Can’t Always Get What You Want

“I need that” is a phrase often heard when spending any significant amount of time with a young and verbal child. Because they haven’t learned the difference yet between a need and a want. Want and need is interchangeable because they are so closely related at that age. It truly does seem like they will not survive if you dare substitute the blue cup for the green one or refuse to bring home yet another rubber ball or buzzing, whirring, plastic-buttoned contraption. One of my responsibilities as a parent, which I take very seriously, is to teach gratitude that all our needs are met as are many of our wants, as well as the difference between the two.

Unfortunately, I live in a society that regularly blurs the line. Watch television for more than ten minutes, and the advertisers will be scrambling to convince you that you can’t possibly fulfill your potential as a human being without the latest bussing, whirring, plastic-buttoned contraption that texts or tweets, navigates or video chats. I work in a retail position where I contribute to the cacophony of encouragement to have certain “essentials” on hand to make life more convenient with your newborn, your toddler, your child.

As for my line of work, I was called out by a manager several weeks ago for mentioning (in a half-joking manner) the fact that God gave us everything we need in order to care for our young. Apparently, a sales associate in a baby store shouldn’t say such things in front of customers, who may be easily persuaded to forgo their crib purchase and swathe their infant in animal skins when such things are mentioned offhandedly in their presence.

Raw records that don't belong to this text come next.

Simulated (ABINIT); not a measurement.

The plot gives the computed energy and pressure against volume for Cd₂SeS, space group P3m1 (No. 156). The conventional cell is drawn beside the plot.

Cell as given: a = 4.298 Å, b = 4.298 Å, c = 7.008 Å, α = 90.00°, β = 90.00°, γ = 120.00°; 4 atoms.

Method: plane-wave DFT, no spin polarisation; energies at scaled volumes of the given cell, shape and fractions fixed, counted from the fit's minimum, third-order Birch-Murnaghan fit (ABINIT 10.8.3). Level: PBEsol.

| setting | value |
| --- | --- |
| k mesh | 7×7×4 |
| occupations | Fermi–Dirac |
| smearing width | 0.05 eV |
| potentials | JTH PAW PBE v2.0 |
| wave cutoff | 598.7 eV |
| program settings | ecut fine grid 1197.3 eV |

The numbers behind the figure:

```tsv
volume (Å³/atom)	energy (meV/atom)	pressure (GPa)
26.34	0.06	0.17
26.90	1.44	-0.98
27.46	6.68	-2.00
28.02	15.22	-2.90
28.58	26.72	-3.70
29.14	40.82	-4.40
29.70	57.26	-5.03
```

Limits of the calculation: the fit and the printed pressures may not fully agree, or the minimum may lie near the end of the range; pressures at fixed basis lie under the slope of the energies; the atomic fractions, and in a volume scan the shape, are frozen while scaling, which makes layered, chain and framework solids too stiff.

But let’s talk about need and want for a minute. What do we really need in order to survive? We need nutritious food to fuel our bodies. We need clean air to fill our lungs. We need fresh water to drink. We need shelter from the elements suitable for the climate in which we live. We need clothing to protect our fragile bodies from the dangers of life outside our mother’s cozy wombs. That’s pretty much it. And in a world where we have so many wants from which to choose, it’s kind of hard to believe that most of us don’t even have all our basic needs met when you think about the hoops one may have to jump through in order to have access to fresh fruits and vegetables, livestock that hasn’t been hopped up on hormones and antibiotics, and water without chlorine or fluoride or any of the other chemicals that have been added to make it “cleaner” but contaminate our bodies in the process.

Instead of buying local or organic, we buy a round of cranium-sized burritos for the family and a vat of carbonated water with chemicals and chemically altered corn products for flavor. Instead of moving into a home that fits our budget and family size, whether we can afford it or not, we supersize to a McMansion seventeen inches away from the neighbor’s McMansion and twenty-three inches away from the fence backing up to that busy street so there’s not even really any yard in which to run around. We work hard and spend long hours separated from our loved ones so that we can spend money on things that we end up giving away or selling in a yard sale and replacing with newer and shinier things six months later. It’s really starting not to make much sense.

Maybe it’s because I’m at a place in my life where I want to spend my money and my time on something that matters. I want to be with my family as well as grow it. I want to pay my debts from the period of my life when I did a lot of spending on wants and whims. I’m not saying that I don’t value things like home-ownership and education, because I do. I don’t really mind the fact that I have those debts. But in trying to teach my son the difference between a need and a want, I’m becoming more acutely aware of the fact that so many of my peers don’t seem to understand the difference themselves.  And yes, I happen to be very well aware of the fact that when I buy a new tank top it’s not because I need one, but rather because I just want to add a little bit of variety to my wardrobe.

Money to me right now is the thing that is either going to allow me to convince my husband that we’re ready to add to our family’s ranks or stand in the way of my dream of having a noisy house full of little ones. I honestly don’t care how big or small said house is. I don’t really care if we don’t have the fanciest toys or can’t afford all manner of lessons or classes for them. I don’t care if we don’t get to watch Curious George or the two hours of nightly post-primetime, post-bedtime television in high definition. It’s not important. We don’t need it. It would be nice to have a bigger house, less debt and the disposable income or flexibility that may come with less debt, perhaps some more gadgets. But at least where the gadgets are concerned, I find that my time in front of screens of whatever variation only leaves me feeling unproductive or guilty for avoiding my real-life-in-the-flesh companions and responsibilities. As much as I loathe it, I feel much more productive having cleaned the bathroom than having finished reading those articles that someone linked on Facebook. Obviously, I do way more of the latter than the former since I will never invite you to enter my bathroom without allowing myself a certain amount of advanced notice. So, there’s still some work to be done there.

All this to say that I’ve been thinking a lot about need and want lately, especially after posting about the baby stuff. I occasionally find myself skimming through financial books, just in case there’s some big secret I’m missing that can help me finally get ahead (here’s a secret: don’t buy financial books because they all say the same thing in different ways). They all encourage the reduction of want-based spending and thoughtful consideration before buying anything, including things that may actually fall into the much smaller need category. This has to be stated and restated in every financial strategy ever written because it’s hard for us to step back and realize that we have surrounded ourselves with mere wants and whims, which ultimately don’t mean much so we feel the need for more and more. If we happen to wake up and take stock, we just might find that without all those things we thought we had to have, we already have exactly what we need.